Adding all those extra Lenten services to the calendar can be daunting.  So much time.  I seem to always be on the quest to find just the right schedule to juggle all the different things that crowd to fill my day.  The latest and greatest schedule usually looks just beautiful on paper.  Neat little blocks of time building neat little days.  And then life descends on the schedule, and the paper is soon crossed out and marked up and a big jumbled mess.  There just never seems to be enough time for all that needs to be done.

The arrival of the Lenten rhythm is the perfect opportunity to reinforce my own rhythm.  Because this myth that there’s not enough time, especially enough time to pray, is just that…a myth.  Sure, there might not be time in a neat little box on my schedule with back to back to back activities and responsibilities, but isn’t that the problem?  Not that there isn’t enough time, but that I think I have all these other responsibilities?  Yes, I must work at worldly responsibilities if I want to live and care for those entrusted to me, but that isn’t the goal of my life.  Look at my planner and schedule, and it sure seems like it is.  Appointments and outings and classes and things, things, things, written all over the place with pen, pencil and crayon in hurried, desperate scribbles.
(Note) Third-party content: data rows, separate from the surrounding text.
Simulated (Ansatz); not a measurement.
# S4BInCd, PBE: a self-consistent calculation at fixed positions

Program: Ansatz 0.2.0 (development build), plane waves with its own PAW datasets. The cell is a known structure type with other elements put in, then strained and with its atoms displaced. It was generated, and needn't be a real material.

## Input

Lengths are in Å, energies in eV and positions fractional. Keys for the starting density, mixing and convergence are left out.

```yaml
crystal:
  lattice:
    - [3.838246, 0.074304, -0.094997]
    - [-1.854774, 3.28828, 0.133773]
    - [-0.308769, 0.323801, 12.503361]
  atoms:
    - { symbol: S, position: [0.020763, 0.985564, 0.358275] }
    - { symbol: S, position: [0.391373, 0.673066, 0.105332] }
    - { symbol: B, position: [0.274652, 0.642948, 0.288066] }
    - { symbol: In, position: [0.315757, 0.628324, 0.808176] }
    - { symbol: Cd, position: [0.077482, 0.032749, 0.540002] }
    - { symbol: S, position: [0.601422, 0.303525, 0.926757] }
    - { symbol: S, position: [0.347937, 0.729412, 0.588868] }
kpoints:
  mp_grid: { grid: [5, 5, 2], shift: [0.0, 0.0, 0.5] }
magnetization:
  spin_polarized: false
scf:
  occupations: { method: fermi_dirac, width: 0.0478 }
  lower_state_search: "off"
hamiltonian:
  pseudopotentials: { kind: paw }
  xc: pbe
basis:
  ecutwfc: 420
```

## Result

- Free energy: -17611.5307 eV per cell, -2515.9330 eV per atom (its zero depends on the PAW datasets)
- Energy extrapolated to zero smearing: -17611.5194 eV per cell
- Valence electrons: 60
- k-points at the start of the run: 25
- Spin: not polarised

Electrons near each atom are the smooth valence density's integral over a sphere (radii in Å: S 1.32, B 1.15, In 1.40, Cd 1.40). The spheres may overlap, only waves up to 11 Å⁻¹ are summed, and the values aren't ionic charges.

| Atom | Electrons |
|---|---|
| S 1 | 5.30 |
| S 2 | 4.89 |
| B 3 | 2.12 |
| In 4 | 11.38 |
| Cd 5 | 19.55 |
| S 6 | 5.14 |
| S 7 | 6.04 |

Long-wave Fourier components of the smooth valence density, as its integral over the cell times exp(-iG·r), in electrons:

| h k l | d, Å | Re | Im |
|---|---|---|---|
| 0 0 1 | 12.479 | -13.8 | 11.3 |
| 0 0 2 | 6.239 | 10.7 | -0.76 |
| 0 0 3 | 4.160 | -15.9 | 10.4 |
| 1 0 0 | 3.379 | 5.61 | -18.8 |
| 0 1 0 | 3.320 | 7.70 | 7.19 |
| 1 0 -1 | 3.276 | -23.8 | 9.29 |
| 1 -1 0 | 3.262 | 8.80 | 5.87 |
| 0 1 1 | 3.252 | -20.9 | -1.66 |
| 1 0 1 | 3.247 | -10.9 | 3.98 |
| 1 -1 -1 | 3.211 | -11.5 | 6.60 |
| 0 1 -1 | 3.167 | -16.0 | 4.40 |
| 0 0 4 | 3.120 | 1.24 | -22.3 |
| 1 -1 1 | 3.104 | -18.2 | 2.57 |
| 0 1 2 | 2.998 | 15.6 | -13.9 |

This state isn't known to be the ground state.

I never used to write down church services or my prayer rule times, because I told myself that there’s no need.  It’s assumed and implied that those will get done.  If prayer truly is such a pillar of my day that I don’t even feel the need to write down a reminder, then why does it always seem to be the first thing to get pushed back and crossed off?  O my wretched soul, why do you continue to be so stubborn, so lazy, and so distant?  You know what you need, but you just won’t be brave enough to go get it.  Life is full of responsibilities, but my one true responsibility, my passion, my life’s work, my very breath, is communion with the living God.  How dare I justify not seeking God by using the sorry excuse of time?  God made time, why do I think my time is anything other than His?

The schedule I’m using now looks very different than the past.  No clock times.  No neat thirty minute increments.  Just the rhythm and schedule that people far greater than me developed.

Each day gets a page.  Each page is divided into blocks of time arranged around the praying of the Hours.  Instead of looking at a list of clock times and trying to make sure my prayer times fit in, I now look at a day of prayer and add the rest of life to it.  Same things get written down.  Same errands and appointments and reminders, it’s just that they are not the markers and the pillars in my day.  Prayer is.

In the space after Third Hour, it’s the time for schooling.  I jot down a reminder to put dinner in the slow cooker and an appointment for an outside class.  Probably need to fit phone calls and emails in.  Not enough room before Sixth Hour?  Well, those will just have to get moved to the next block.  Three kids all need to be at three different places before Ninth Hour.  Gotta make sure that laundry is done before Compline.  The day stops being about the time and becomes about the prayer.  The Hours are the moments of punctuation.  The pause.  The regrouping.  The focus.  Everything else is just the in between.

This week, Vespers time means Canon or Presanctified.  I’m purposely not writing anything after that.  And that’s how my days are scheduled…with purpose.  Not to live and try to pray, but to live life as prayer.  The blocks might get ridiculously full some days, but those are the times that it’s even more vital to stop and pray, not to pray less.  Oh, I wish they were all peaceful moments at the icon corner with incense, but sometimes it’s clutching my prayer rope in the car or pretending to go to the bathroom for a few, stolen minutes.  I can’t just blow past that stopping point, that pillar of prayer in my day.  I can run and stretch and pull myself all over the schedule instead of praying, but what could possibly be worth doing without prayer?

As I walked back to the nature center to pick up Hilary, I came to a footbridge over the canal.  I paused to snap some pictures of the retreating ice cover, and a bob and a flutter of a different shade of white caught my eye.


Four female deer stood to the side of the bridge, wanting to cross the path but wanting first and foremost to know my intentions.  I instantly froze my movement and watched.  Willing the wind to stop blowing my scent in their direction, I soon accepted that there was no fooling these young ladies.  They knew I was there.  They had places to go and things to do, but that didn’t matter at the moment.  They had time to wait me out.

After awhile, I slowly crept across the bridge and moved to pass them on the trail.  One doe was wary, yes, but not intimidated.  We held eye contact for the longest time, me thanking her and God for her beauty, and she inching toward me as the others munched away at the brush.

Lent takes a lot of extra time.  Extra services; extra efforts in cooking; extra prayer; extra activities.  But if I go to every service and read every book and do everything just the right way…if it doesn’t change me…then I’m just wasting my time.

Time is a forward push, a marathon.  It never stops, each day wasting away at a frantic pace.  If I want to live a life of prayer, then I have to forget about time.  There will never be enough time, but there doesn’t have to be.  This moment.  Right here.  Washing the dishes at Vespers, wiping noses at Sixth Hour, or getting lost in the soft, brown pools of a deer’s eyes at Ninth Hour, this is what time is all about.  The time to pray.